Men often discover their affinity to each other by the mutual love
they have for a book--just as two persons sometimes discover a
friend by the admiration which both entertain for a third. There
is an old proverb, "Love me, love my dog." But there is more
wisdom in this: "Love me, love my book." The book is a truer and
higher bond of union. Men can think, feel, and sympathise with
each other through their favourite author. They live in him
together, and he in them.

"Books," said Hazlitt, "wind into the heart; the poet's verse
slides into the current of our blood. We read them when young, we
remember them when old. We read there of what has happened to
others; we feel that it has happened to ourselves. They are to be
had everywhere cheap and good. We breathe but the air of books.
We owe everything to their authors, on this side barbarism."

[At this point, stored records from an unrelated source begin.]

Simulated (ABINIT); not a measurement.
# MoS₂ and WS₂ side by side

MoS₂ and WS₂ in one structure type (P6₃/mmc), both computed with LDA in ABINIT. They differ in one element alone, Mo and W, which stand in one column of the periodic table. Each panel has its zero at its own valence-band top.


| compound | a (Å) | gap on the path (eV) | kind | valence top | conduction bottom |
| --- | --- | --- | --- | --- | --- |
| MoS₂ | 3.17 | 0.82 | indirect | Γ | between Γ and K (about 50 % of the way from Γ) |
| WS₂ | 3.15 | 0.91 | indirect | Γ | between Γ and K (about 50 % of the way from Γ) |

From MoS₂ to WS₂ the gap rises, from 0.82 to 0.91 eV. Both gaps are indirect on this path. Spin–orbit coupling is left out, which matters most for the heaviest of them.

A good book is often the best urn of a life, enshrining the best
thoughts of which that life was capable; for the world of a man's
life is, for the most part, but the world of his thoughts. Thus
the best books are treasuries of good words and golden thoughts,
which, remembered and cherished, become our abiding companions and
comforters. "They are never alone," said Sir Philip Sidney, "that
are accompanied by noble thoughts." The good and true thought may
in time of temptation be as an angel of mercy purifying and
guarding the soul. It also enshrines the germs of action, for
good words almost invariably inspire to good works.